Often at work, we will pull data from an upstream system into a delta table, delete the matching rows in the main table and insert the updated rows. This works great and is fast but has a major assumption : That the rows from the upstream system will NEVER disappear.
-- ============================================================================
-- How to Delete Rows That do not Exist in Another Table
--
-- Often at work, we will pull data from an upstream system into a delta table,
-- delete the matching rows in the main table and insert the updated rows. This
-- works great and is fast but has a major assumption : That the rows from the
-- upstream system will NEVER disappear.
--
-- As part of a process I am working on, I needed to be able to the delta table
-- run but then remove any rows that disappeared from the upstream system. Below
-- are a few ways you can do this. I suggest you use the first as it is the most
-- efficient of the three assuming you have a index on your key columns.

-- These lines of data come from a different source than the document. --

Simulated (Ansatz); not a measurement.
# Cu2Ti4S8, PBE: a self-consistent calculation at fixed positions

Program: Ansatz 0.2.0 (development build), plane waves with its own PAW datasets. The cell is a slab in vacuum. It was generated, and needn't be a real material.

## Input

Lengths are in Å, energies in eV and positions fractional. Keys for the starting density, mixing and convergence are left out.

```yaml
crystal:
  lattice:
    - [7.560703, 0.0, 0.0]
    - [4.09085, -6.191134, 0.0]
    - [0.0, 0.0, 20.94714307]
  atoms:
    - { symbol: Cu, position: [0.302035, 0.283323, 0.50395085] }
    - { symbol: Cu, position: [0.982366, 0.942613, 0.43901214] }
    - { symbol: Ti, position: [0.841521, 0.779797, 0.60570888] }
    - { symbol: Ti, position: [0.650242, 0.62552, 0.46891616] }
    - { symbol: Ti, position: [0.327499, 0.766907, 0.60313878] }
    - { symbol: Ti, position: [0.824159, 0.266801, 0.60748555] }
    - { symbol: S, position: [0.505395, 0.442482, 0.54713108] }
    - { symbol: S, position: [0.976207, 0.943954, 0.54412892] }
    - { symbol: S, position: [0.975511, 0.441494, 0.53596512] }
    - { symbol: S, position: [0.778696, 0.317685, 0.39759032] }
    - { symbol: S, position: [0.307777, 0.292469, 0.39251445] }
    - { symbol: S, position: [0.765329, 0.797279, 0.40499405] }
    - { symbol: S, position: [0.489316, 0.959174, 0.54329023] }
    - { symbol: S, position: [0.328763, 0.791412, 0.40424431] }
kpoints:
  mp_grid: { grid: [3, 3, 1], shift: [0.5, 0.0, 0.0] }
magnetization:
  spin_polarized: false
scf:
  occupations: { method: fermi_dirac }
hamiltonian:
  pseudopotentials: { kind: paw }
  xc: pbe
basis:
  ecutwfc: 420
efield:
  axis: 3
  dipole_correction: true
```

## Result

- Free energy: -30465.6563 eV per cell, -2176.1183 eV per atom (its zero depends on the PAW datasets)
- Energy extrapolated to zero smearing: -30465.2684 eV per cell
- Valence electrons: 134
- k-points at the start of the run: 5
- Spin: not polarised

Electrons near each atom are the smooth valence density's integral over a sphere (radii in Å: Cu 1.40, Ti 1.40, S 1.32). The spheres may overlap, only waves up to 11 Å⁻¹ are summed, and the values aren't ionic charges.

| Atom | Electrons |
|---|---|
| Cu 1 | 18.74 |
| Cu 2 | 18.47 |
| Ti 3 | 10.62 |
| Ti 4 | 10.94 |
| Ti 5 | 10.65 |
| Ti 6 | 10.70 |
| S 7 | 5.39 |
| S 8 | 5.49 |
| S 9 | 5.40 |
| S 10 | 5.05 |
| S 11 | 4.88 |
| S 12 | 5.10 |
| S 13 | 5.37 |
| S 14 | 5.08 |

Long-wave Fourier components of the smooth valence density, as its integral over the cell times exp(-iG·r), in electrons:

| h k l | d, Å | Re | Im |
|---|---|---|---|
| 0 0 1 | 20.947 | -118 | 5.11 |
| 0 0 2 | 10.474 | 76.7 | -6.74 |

-- ============================================================================
--
-- Using LEFT JOIN/IS NULL:
DELETE FROM BLOB b
LEFT JOIN FILES f ON f.id = b.fileid
WHERE f.id IS NULL;
--
-- Using NOT EXISTS:
DELETE FROM BLOB
WHERE NOT EXISTS(
SELECT NULL FROM FILES f
WHERE f.id = fileid
);
--
-- Using NOT IN:
DELETE FROM BLOB
WHERE fileid NOT IN (
SELECT f.id FROM FILES f);